Indarsingh calls on gov’t to pay retrenched Petrotrin workers
Couva South Member of Parliament Rudranath Indarsingh is today calling on Finance Minister Colm Imbert, Energy Minister Franklyn Khan and Labour Minister Jennifer Baptiste-Primus to explain why over 100 former Petrotrin workers have not been paid their full settlement remuneration packages by the defunct oil company.
Indarsingh said that this is totally unacceptable given the assurances and commitment made to the workers by the Keith Rowley-led Cabinet that they would have been paid prior to the Company’s last day of operations – November 30, 2018.
“Why is that that these former employees now have to seek redress and intervention from the Industrial Court to get what is theirs; why the continued anti-worker stance from this Administration?”
Indarsingh said that as a former Trade Union President, he continues to witness with amazement and disbelief the continued violation of the Retrenchment and Severance Benefits Act that is there to protect the rights and hard-earned benefits that Trade Unions had secured for their members. In this case, Petrotrin had until December 30, 2018 to pay these workers their outstanding monies but seven weeks past that date, the workers are literally begging for what is due to them.
He questioned which authority had the responsibility for ensuring that the workers received their monies from the defunct State-owned Petrotrin. Is it the Central Government or the new company that assumed the operations of Petrotrin, Trinidad and Tobago Petroleum Holding Company Ltd?
The Couva South MP called the non-payment of redundancy entitlements as being mean-spirited by the Government who he says have ignored the many years of loyal service that these employees had made to Petrotrin.

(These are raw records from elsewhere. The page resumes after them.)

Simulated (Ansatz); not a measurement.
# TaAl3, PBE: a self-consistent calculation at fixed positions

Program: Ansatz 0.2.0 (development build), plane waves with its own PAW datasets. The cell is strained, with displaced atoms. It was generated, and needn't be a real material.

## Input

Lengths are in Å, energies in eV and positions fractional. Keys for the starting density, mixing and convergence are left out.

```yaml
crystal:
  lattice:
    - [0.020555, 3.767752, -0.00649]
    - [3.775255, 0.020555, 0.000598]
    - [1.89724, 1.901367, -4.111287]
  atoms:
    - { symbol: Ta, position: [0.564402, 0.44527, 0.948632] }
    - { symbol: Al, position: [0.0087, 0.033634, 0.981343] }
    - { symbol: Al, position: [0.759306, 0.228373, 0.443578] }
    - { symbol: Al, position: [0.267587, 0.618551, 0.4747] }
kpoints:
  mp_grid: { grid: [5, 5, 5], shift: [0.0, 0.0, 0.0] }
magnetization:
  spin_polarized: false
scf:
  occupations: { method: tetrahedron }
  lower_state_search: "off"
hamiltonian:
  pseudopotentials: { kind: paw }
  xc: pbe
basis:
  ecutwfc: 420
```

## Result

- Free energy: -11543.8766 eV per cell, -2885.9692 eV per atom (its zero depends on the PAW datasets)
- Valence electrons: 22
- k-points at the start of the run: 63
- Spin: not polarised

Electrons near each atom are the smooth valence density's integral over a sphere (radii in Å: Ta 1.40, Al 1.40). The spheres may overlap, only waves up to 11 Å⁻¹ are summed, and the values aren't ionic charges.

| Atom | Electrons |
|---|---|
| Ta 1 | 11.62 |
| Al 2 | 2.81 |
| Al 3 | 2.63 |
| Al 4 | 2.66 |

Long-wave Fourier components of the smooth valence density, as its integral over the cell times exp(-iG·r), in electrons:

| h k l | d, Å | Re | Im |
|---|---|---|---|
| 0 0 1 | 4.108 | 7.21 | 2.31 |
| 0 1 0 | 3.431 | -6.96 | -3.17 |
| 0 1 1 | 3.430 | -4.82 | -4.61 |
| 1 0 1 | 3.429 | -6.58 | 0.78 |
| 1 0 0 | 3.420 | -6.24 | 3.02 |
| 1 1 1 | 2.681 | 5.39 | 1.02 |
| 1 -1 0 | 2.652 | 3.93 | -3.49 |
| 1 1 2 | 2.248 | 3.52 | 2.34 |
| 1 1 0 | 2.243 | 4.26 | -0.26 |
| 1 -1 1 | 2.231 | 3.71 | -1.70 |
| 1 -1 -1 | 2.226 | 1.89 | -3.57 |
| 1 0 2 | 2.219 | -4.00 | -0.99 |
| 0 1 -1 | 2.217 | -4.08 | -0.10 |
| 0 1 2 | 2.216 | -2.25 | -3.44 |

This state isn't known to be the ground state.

He again was very critical of the approach by the Minister of Labour and Small Enterprise Development Jennifer Baptiste-Primus who has been promising to update and modernise important labour legislations, such as the Industrial Relations act and the Retrenchment & Separation Benefits Act but so far has been part of an Administration which has continually undermined the principles of good industrial relations practices and labour laws since it came into office in September 2015.
Indarsingh, a former Minister of State in the Ministries of Labour and Finance in the People’s Partnership Administration, said he was not surprise at this turn of events since even before Petrotrin’s closure was announced, the Rowley-led Cabinet had been blatantly dishonest with the country on the course of action it had adopted with regards to the closure of the refinery.